Comparing Two Datasets

iamnagus · Post by **iamnagus** » Mon Dec 17, 2007 3:13 am

I have two input files here,
Before_file1 & After_file2(sequential file stages).

Now I want to compare these two files and to get the MODIFIED, NEW-INSERTED & DELETED records.

I know this problem in Parallel Jobs, by using Change Caprute stage.
But I dont know in server addition.

In my current project it is necessary..

Can anyone help me?

Thanks in Advance

ArndW · Post by **ArndW** » Mon Dec 17, 2007 4:36 am

Load one of the files into a hashed file, the use that hashed file as a reference for the other. If the lookup fails it is a "N"ew one, if it succeeds then it is a "M"odified one.
Capturing deleted records this way is a bit more difficult, you could always load both files into hashed files and do lookups, or combine both files, sort and aggregate. A lot depends upon the sizes of your files.

chulett · Post by **chulett** » Mon Dec 17, 2007 7:34 am

For deletes, just reverse the roles and check again. A hashed file miss would be a deleted record then.

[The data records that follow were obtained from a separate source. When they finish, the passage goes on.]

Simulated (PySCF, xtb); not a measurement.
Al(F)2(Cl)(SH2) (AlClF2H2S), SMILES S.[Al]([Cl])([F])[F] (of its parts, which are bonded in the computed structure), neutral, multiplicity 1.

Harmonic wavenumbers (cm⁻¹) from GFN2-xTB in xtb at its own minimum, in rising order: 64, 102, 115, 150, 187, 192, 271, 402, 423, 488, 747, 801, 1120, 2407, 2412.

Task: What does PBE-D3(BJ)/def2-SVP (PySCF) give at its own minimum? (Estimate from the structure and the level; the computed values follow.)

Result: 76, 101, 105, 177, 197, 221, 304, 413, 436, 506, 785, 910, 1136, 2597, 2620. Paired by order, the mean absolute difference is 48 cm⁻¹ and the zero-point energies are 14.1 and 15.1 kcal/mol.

jdmiceli · Post by **jdmiceli** » Mon Dec 17, 2007 4:11 pm

Depending on how much data is involved with each row in the sequential files, follow Arnd's suggestion about using the hashed file, but only put the PK fields in there, this will make your hashed file smaller and possibly speed things up as well. Once again, this depends on the amount of data you are dealing with. Just a slight modification to his suggestion.

Hope that helps!

jdmiceli · Post by **jdmiceli** » Mon Dec 17, 2007 4:12 pm

Depending on how much data is involved with each row in the sequential files, follow Arnd's suggestion about using the hashed file, but only put the PK fields in there, this will make your hashed file smaller and possibly speed things up as well. Once again, this depends on the amount of data you are dealing with. Just a slight modification to his suggestion.

Hope that helps!